You Suck: Thumbs in the womb as predictors of handedness

I actively look for articles and studies on handedness but they’re not always easy to find.  Sometimes I only run across them by accident, like this item from June 2020 on handedness in the womb.  It addresses the “nature or nurture” argument about handedness:

Does Left-Handedness Develop Before or After Birth?

About 10.6% of humans are left-handed (Papadatou-Pastou et al., 2020). One of the longstanding questions in scientific research on left-handedness is, at which point in life it actually develops.

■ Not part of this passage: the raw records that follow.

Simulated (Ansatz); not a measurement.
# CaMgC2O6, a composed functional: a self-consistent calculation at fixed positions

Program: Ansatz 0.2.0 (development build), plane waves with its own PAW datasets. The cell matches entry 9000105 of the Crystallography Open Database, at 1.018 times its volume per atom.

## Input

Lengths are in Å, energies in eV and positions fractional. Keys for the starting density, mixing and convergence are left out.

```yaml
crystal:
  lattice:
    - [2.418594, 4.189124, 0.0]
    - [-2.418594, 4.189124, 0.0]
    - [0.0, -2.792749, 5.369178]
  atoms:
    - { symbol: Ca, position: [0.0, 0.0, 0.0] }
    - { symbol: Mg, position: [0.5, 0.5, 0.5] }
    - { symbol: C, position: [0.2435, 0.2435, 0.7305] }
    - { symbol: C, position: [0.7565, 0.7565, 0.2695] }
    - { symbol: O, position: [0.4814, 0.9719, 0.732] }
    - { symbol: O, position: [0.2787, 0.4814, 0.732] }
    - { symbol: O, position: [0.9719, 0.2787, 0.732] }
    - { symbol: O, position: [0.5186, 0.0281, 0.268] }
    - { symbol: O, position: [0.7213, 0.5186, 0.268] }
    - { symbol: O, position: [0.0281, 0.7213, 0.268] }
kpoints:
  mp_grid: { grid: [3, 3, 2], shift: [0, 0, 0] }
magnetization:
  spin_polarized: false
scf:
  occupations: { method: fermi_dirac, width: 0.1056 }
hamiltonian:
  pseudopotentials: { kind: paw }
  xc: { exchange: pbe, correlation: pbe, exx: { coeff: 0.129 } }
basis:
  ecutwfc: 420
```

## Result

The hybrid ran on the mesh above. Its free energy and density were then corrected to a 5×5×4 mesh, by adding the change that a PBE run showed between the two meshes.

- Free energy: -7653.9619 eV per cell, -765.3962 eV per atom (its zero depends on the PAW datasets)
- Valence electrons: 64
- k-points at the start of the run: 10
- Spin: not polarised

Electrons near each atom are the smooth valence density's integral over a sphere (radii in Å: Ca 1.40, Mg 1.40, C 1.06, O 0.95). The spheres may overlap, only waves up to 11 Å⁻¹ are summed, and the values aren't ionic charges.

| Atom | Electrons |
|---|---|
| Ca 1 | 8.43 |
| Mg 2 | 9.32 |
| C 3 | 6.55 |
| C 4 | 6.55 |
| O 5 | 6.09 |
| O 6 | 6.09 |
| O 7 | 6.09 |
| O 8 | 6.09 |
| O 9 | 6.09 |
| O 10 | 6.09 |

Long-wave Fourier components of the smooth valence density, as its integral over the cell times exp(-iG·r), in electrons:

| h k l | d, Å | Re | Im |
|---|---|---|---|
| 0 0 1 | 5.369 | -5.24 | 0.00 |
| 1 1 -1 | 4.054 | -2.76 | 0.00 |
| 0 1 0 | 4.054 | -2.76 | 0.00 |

One commonly held idea is that it is possible to know for certain whether a child is left-handed or not once he or she starts writing. However, scientific studies show that left-handedness actually develops much earlier to in primary school. In fact, it actually develops before we are even born.

Scientists have investigated left-handedness in unborn babies using real-time ultrasound recording in order to track the movements of their arms and hands in the womb.

For example, one study analyzed real-time ultrasound recordings of 72 fetuses 10 weeks after gestation, focusing on left and right arm movements (Hepper et al., 1998).

[. . .]

The big question about these studies on arm movements and thumb sucking is, whether these behaviors actually predict left- and right-handedness later in life or are unrelated. To answer this question, a longitudinal study tested handedness in 75 children aged between 10 and 12 years in which thumb sucking preferences had been examined using real-time ultrasound recording when they were still fetuses (Hepper et al., 2005).

The results were quite impressive.

Overall, 60 of the children were right-handed as fetuses and all 60 were also right-handed at ages 10 to 12. Thus, a preference to suck the right thumb as a fetus is highly predictive of right-handedness in later life. The remaining 15 children preferred to suck the left thumb as fetuses. In this group, 10 children were left-handers at ages 10 to 12, and 5 were right-handers.

Thus, thumb-sucking preferences as fetus predicted handedness as a child in 70 out of 75 children correctly.

The emphasis at the end is mine.

Once again, correlation does not prove causation, but it does prove this should be studied more.  Leave lefty kids alone until the science is in.  And even then, leave them alone.


  1. Bruce says

    All humans are raised in cultures dominated by teachers etc who are mostly right handed. Thus, any statistic that, say, 10% of people are left handed is really measuring the combined effects of nature and of nurture under these circumstances.
    I doubt any society will ever try the experiment of taking randomly selected kids away from their families at birth, to be raised exclusively in environments with only left handed people. It would be hard to find even a natural experiment of kids raised by lefties who send the kid to a school with only lefty students and only lefty teachers.
    My point is that the cited data suggests that the natural percent of lefties in equal environments would not be 10%, but over 20%.
    So half of all born-lefties likely get trained or persuaded into thinking they are just awkward right-handed people, and never think they could have been a lefty.
    Even the best-intended surveys will be missing a huge amount of the story.
    I wonder what other aspects of human nature also fall under such invasive yet invisible pressure? If the pressure on lefties, instead of cutting 21% down to 10.2%, perhaps cut it down from say 3% to 1%, then we could speculate that humanity might never notice or admit that being left-handed was even a possible question.
    What other aspects of life might be accidentally hidden and sublimated without any of us even knowing that a question had existed? Fascinating.

  2. kestrel says

    That is really interesting. Many years ago I saw a program on PBS where scientists were looking at right- or left-handedness in mice. The mice had been trained to climb a stick and at the top there was a tube where they could get out a piece of food while still hanging on to the stick, and the idea was to look at which paw they preferred for grabbing the food. Some of the mice used the left and some used the right. That always stayed with me, that **animals** could have handedness. That would be hard to study of course but there are probably bears, or coyotes, that prefer reaching or leaping to the left rather than the right.

    But yes, absolutely. As an ambi, please, let children use whatever hand they wish. Both work great, I can assure you.